Many, if not all, of the participants in this roundtable have indicated their support for investing Social Security funds in the stock market in some form, either collectively through the trust fund, or individually through private accounts. While the Social Security Administration (SSA) has made detailed projections for wage growth, life expectancy, birth rates, and all the other variables relevant to the solvency of the program, it has never made projections for the components of stock returns, dividends and capital gains. In fact, the actuaries at SSA do not even presently have the expertise to make such projections, since stock returns have never previously been relevant to the solvency of the program.

Most people do not realize that SSA has no projections of stock returns. When SSA has analyzed plans that call for invested funds in the stock market, they have used projections of returns that have been suggested to them by others. But, the actuaries at SSA have never themselves attempted to construct a set of returns that are consistent with their other projections.

This point is very important, because the plans that call for putting Social Security funds in the stock market generally assume that the real returns in the stock market will be between 6.75-7.0 percent based on past experience. This assumption ignores the fact that current price to earnings ratios for major stock indexes are over to 30 to 1, compared to an average of less than 15 to 1 over the prior fifty years. It also ignores the fact that the Social Security Trustees project that domestic profits will grow less than 1.5 percent annually over the next seventy five years, compared to an average growth rate of more than 3.0 percent over the previous seventy five years. No economist has yet to be able to show how 6.75-7.0 percent real returns can be obtained with current stock valuations and the projected growth rate of profits. My calculations suggest that, if the other projections in the Trustees Report are correct, the real returns on stock will be approximately 3.5 percent (see letter to Martin Feldstein, 5-15-99, www.preamble.org).

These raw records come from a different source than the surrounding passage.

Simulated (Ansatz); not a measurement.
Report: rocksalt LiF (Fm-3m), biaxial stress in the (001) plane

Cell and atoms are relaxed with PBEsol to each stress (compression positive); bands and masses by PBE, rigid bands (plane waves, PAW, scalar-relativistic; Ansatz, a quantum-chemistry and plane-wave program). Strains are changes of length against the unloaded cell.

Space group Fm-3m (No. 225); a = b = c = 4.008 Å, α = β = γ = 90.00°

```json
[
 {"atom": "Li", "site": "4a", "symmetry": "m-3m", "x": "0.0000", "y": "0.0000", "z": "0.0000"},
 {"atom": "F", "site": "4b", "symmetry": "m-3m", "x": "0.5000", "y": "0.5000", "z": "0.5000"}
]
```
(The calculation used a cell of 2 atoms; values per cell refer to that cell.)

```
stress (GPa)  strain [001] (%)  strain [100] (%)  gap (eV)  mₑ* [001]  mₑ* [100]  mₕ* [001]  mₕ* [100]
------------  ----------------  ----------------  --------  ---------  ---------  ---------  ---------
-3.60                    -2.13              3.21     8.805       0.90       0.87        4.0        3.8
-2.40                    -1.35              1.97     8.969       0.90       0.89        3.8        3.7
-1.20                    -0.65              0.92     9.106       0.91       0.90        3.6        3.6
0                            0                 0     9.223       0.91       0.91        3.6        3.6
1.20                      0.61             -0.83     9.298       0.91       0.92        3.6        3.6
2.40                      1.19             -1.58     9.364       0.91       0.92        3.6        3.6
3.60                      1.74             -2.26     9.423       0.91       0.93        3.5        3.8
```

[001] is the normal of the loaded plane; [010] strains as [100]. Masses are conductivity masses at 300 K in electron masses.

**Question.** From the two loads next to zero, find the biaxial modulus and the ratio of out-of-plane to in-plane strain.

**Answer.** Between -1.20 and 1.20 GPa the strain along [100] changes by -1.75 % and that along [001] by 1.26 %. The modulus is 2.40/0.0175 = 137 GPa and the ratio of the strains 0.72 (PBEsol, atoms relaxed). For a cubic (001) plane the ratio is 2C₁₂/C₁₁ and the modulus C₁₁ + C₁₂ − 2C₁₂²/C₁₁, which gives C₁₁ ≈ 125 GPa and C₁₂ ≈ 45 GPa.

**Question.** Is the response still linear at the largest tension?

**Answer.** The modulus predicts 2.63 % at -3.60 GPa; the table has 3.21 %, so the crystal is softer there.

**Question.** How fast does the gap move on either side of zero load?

I would like to know if the members of Congress participating in this debate would be willing to require that the Social Security Administration make projections of the components of stock returns, dividends and capital gains, which are consistent with their other projections, before they agree to place Social Security money in the stock market. If the answer to this question is no, I would like to now why these members of Congress believe that it is important to have careful projections for wage growth, life expectancies, and the all other relevant variables, when we can just solve any shortfall by using numbers on stock returns that have never been subjected to the same level of scrutiny.